Tim Fedak tour at Wasson’s Bluff: from deer carcasses to dinosaur bones

Tim Fedak

Tim Fedak shows fallen sandstone rock that could contain fossils

“This is one of the most beautiful places in the province,” Tim Fedak says as he begins a tour Saturday of Wasson’s Bluff on the Minas Basin, 8.5 kilometres east of Parrsboro.

The director/curator of the Fundy Geological Museum is leading a small group that includes a visiting couple from Holland, a Ship’s Company actor and the author of the Wikipedia article on Wasson’s Bluff.

As he scans a red sandstone cliff, Fedak says that if you want to find a fossil, you have to believe you’re going to find one. Fedak himself has discovered the remains of several 200 million-year-old dinosaurs since he first started looking here in 1997.

“Never give up,” he adds. “You never know when you’ll see what you’re looking for.”

He points out, however, that under provincial legislation, fossil hunters need a permit before using rock hammers on the protected cliffs at Wasson’s Bluff.

All fall down

Fedak tells the group that this year, he found three deer carcasses along the shore.

“We had a brutal winter, they just fell off the [cliff] edge, things fall off edges all the time.”

He adds that may be one reason why so many dinosaurs died in this area and got preserved.

“There is a skeleton that was found just on the other side of that grey basalt,” he says pointing in the direction of a small patch of orange rock. “Its bones are all bashed up…It could have easily fallen off the cliff during a cliff fall or an earthquake.”

Fedak says dramatic events were happening 200 million years ago during the boundary between the Triassic and Jurassic geological periods. Massive earthquakes shook the landscape as billions of tonnes of molten rock spewed into the air from deep inside the earth.
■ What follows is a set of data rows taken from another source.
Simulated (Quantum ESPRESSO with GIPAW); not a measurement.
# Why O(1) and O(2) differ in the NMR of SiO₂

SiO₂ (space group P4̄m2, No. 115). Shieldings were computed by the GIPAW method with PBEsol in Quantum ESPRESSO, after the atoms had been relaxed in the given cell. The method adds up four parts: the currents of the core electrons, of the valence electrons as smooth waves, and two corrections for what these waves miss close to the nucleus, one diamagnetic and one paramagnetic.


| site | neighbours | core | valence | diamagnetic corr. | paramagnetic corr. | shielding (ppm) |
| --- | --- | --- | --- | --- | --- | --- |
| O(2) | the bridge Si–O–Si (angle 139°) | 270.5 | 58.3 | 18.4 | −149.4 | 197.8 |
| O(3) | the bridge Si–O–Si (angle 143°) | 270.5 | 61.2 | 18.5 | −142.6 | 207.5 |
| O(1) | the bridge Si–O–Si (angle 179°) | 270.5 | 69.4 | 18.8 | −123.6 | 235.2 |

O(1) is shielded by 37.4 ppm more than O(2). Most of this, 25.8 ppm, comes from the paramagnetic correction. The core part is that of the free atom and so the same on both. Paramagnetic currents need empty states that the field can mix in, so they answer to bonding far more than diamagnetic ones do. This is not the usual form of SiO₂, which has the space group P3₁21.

Mary-Colin Chisholm at Wasson's Bluff

Mary-Colin Chisholm at Wasson’s Bluff

Today, that ancient lava forms the imposing grey basalt cliffs that contain many exotic-looking minerals. The red sandstones that covered and preserved ancient fossils formed about 40,000 years later, a mere eye-blink in geological time.

As the tour ended, Ship’s Company actor Mary-Colin Chisholm said she found it “very sad and disturbing and wonderful” to think that the unique fossil record depends on the slight difference in age between sandstone and basalt. She also said she has trouble imagining a span of 200 million years.

“I don’t know if my brain can even contain it because it’s right here on the edge of a living bay that there’s little critters and rocks and animals making their own fossils right beside these 200 million-year-old images.”